Thread (30 messages) 30 messages, 5 authors, 2011-09-05

Re: [PATCH 08/16] ext4: Calculate and verify checksums for inode bitmaps

From: Darrick J. Wong <hidden>
Date: 2011-09-05 22:12:26
Also in: linux-fsdevel, lkml

On Mon, Sep 05, 2011 at 02:45:28PM -0500, James Bottomley wrote:
On Mon, 2011-09-05 at 11:22 -0700, Darrick J. Wong wrote:
quoted
On Fri, Sep 02, 2011 at 03:27:21PM -0600, Andreas Dilger wrote:
quoted
On 2011-09-02, at 1:18 PM, Darrick J. Wong wrote:
quoted
On Wed, Aug 31, 2011 at 10:49:05PM -0600, Andreas Dilger wrote:
quoted
On 2011-08-31, at 6:31 PM, Darrick J. Wong wrote:
quoted
Compute and verify the checksum of the inode bitmap; the checkum is stored in
the block group descriptor.
I would prefer if there was a 16-bit checksum for the (most common)
32-byte group descriptors, and this was extended to a 32-bit checksum
for the (much less common) 64-byte+ group descriptors.  For filesystems
that are newly formatted with the 64bit feature it makes no difference,
but virtually all ext3/4 filesystems have only the smaller group descriptors.

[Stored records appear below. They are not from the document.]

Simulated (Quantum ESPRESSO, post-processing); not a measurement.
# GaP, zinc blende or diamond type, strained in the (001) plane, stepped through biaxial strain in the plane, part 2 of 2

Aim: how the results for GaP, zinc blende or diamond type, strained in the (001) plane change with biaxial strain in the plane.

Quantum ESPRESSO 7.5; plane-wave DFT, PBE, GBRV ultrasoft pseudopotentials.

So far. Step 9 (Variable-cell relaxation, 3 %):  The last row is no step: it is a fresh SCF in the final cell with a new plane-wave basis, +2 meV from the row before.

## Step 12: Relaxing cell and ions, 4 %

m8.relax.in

Regardless of whether using half of the crc32c is better or worse than
using crc16 for the bitmap blocks, storing _any_ checksum is better than
storing nothing at all.  I would propose the following:
That's an interesting reframing of the argument that I hadn't considered.
I'd fallen into the idea of needing crc32c because of its bit error
guarantees (all corruptions of odd numbers of bits and all corruptions of
fewer than ...4? bits) that I hadn't quite realized that even if crc16
can't guarantee to find any corruption at all, it still _might_, and that's
better than nothing.

Ok, let's split the 32-bit fields and use crc16 for the case of 32-byte block
group descriptors.
I noticed the crc16 calculation is actually _slower_ than crc32c,
probably because the CPU cannot use 32-bit values when computing the
result, so it has to do a lot of word masking, per your table at
https://ext4.wiki.kernel.org/index.php/Ext4_Metadata_Checksums.
Also, there is the question of whether computing two different
checksums is needlessly complicating the code, or if it is easier
to just compute crc32c all the time and only make the storing of
the high 16 bits conditional.

What I'm suggesting is always computing the crc32c, but for filesystems
that are not formatted with the 64bit option just store the low 16 bits
of the crc32c value into bg_{block,inode}_bitmap_csum_lo.  This is much
better than not computing a checksum here at all.  The only open question
is whether 1/2 of crc32c is substantially worse at detecting errors than
crc16 or not?
All the literature I've read has suggested that crc16 can't guarantee any error
detection capability at all with data buffers longer than 256 bytes.
Um, so in a hashing algorithm that maps f:Z_m -> Z_n you can never
guarantee error detection if m>n because of hash collisions.  All you
can guarantee is that if f(a) != f(b) then a != b, so crc16 wouldn't be
able to *guarantee* error detection in anything over 2 bytes.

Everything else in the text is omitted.